Good Words

Sermon 02/22/2009

Transformation, Transfiguration, Transmission ~ by Reverend Thomas Cary Kinder
February 22, 2009 Last Sunday after Epiphany, Transfiguration
First Congregational Church in Thetford, Vermont, UCC
Mark 8:34-36, 9:1-9

Transfiguration Sunday is a festival of light, the peak experience of epiphany, a sneak preview of the world set right and made beautiful by God’s power of love and life and light. Today we need to fill up with all this brilliance before heading into the lugubrious spiritual mud season of Lent. In this time of economic, environmental and international distress, in a week when a cartoon in a major New York newspaper portrayed our African American president as the old racist stereotype of a monkey and encouraged that he be assassinated, in a time when many families in this church are struggling with illness or loss or transition, we need light more than ever.
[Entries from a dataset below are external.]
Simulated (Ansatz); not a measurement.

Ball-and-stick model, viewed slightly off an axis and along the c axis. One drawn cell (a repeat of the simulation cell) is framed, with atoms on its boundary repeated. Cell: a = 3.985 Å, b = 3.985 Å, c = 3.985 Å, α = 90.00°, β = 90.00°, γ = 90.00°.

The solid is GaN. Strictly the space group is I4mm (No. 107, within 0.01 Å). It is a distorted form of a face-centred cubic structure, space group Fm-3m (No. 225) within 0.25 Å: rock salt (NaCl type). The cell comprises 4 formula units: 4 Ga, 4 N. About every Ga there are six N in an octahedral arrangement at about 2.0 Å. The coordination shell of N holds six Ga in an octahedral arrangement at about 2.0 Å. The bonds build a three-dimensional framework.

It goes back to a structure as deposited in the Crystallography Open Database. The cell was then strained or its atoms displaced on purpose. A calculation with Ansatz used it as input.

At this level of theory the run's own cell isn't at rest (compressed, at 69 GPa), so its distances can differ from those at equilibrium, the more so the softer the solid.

I would like to help you find all that light through this sermon, but I am beginning at a disadvantage. The title hints at it, with its three heavy Latinate nouns: transformation, transfiguration and transmission. Oooph. That doesn’t say “light.”

And the title is not nearly as heavy as the scripture that inspired it. In the illustrated children’s story version of the transfiguration, Jesus and Peter, James and John take a nice summer hike up to a mountain meadow where suddenly Jesus is seen to be dressed all in clean white robes and God calls dotingly down from the clouds, “This is my beloved son.” That is the way we like to remember it.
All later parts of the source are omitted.